To remind: No one - at all - measures life expectancy by place of birth
We’ve pointed this out a number of times before. No one - absolutely no one at all - measures life expectancy by place of birth:
It is a league table that no one wants to top. For the first time in 20 years, Blackpool, a once-glamorous seaside resort, this week overtook Glasgow to have the lowest average male life expectancy in the UK.
Men born in Blackpool will now live until just after their 73rd birthday on average, according to the Office for National Statistics (ONS) study, six years less than the average in the rest of England.
The figures highlighted an uncomfortable truism about modern life in Britain: wealth brings health and poverty kills, in what the ONS called a “clear” north-south divide.
The first paragraph could well be correct. The second is not. Yea even the ONS is wrong on this:
The 10 highest local area male life expectancies at birth were all located in the south of England; the 10 lowest were in Scotland, in the north of England and in Wales.
We do not measure lifespan by place of birth. We measure life span by place of death.
To give a personal example, as and when - hopefully long delayed - the Grim Reaper comes for me I will contribute to life span figures for a small town in the Alentejo, in Portugal. Not my place of birth (Torquay), my place of upbringing (Bath, relevant for any measures about Sure Start, primary school and all that) or any of the other places I’ve lived (the US a couple of times, Italy, Russia and so on). Now, yes, I’m probably more mobile than most over life so far. But it’s still vital to grasp this point.
At the level of detail the ONS is reporting there are some 400 (-ish) local areas in the UK. What is being measured is age of death of a person then registered against the one of those local areas that death happened in. OK, useful number. Interesting to know. But what it is not is the expected lifespan of someone born in that local area.

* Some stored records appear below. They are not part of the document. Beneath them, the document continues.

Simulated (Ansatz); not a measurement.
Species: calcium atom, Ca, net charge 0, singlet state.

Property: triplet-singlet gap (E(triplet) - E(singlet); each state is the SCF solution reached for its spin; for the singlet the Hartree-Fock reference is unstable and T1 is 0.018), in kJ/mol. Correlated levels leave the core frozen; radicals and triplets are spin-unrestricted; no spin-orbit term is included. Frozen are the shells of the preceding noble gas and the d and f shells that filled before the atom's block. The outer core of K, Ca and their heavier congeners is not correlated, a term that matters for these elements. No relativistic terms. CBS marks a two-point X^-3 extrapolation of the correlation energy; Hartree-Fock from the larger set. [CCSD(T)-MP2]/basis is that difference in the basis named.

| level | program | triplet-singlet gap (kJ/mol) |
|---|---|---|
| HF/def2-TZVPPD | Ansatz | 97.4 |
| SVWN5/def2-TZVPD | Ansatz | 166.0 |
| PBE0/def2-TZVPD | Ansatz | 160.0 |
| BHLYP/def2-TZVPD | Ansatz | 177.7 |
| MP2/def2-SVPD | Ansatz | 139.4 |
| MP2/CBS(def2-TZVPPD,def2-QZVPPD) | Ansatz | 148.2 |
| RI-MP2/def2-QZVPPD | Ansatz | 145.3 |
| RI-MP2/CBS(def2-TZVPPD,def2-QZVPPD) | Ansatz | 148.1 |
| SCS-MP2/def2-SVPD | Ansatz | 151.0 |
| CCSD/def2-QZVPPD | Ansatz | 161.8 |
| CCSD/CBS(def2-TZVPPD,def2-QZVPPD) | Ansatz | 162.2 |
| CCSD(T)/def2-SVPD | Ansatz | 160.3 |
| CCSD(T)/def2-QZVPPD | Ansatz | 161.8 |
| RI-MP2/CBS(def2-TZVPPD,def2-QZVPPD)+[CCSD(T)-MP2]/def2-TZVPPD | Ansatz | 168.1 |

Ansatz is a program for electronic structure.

For people move around during their lives. Few move country quite as much as I have done but there’s always a certain amount of internal migration. And the lower we go in our area measurement the greater will be that migration rate. It’s almost certainly true that the vast majority of deaths in the UK happen to someone born in the UK. This becomes less so when looking at the constituent nations, less again when looking at county, lower again at this local area and who, really, thinks that anything more than a distinct minority dies in the same council ward they were born into?
The importance of this is that without knowing the rates of internal migration - which we do not know - we cannot now ascribe conditions at birth to length of lifespan. Sure, sure, we all agree there will be influences. Obviously. But our expected lifespan numbers are a proxy for this. And a proxy that does not work at the more detailed levels of population study. Therefore we cannot use the more detailed numbers for smaller geographical areas as guides to policy.
Anyone who now tries to say that we’ve got to do something about babbies in Blackpool is not just wrong they’re ignorant. Because the information we’ve got doesn’t tell us anything about babbies in Blackpool. It tells us the age people in Blackpool die at, but it’s “people in Blackpool” not “people born in Blackpool”. Those two are only the same if there’s no migration at all across local authority boundaries in and or around Blackpool. Something that simply is not true.
Yes, yes, statistics are nice to know and all that. But before we use them to do anything we need to know exactly what is being measured. Expected lifespan statistics are the age at which people die in a particular location. Not, not at all, the age at which someone born there is going to die. We simply do not have, in any shape or form, statistics relating lifespan and place of birth at any detailed geographic level.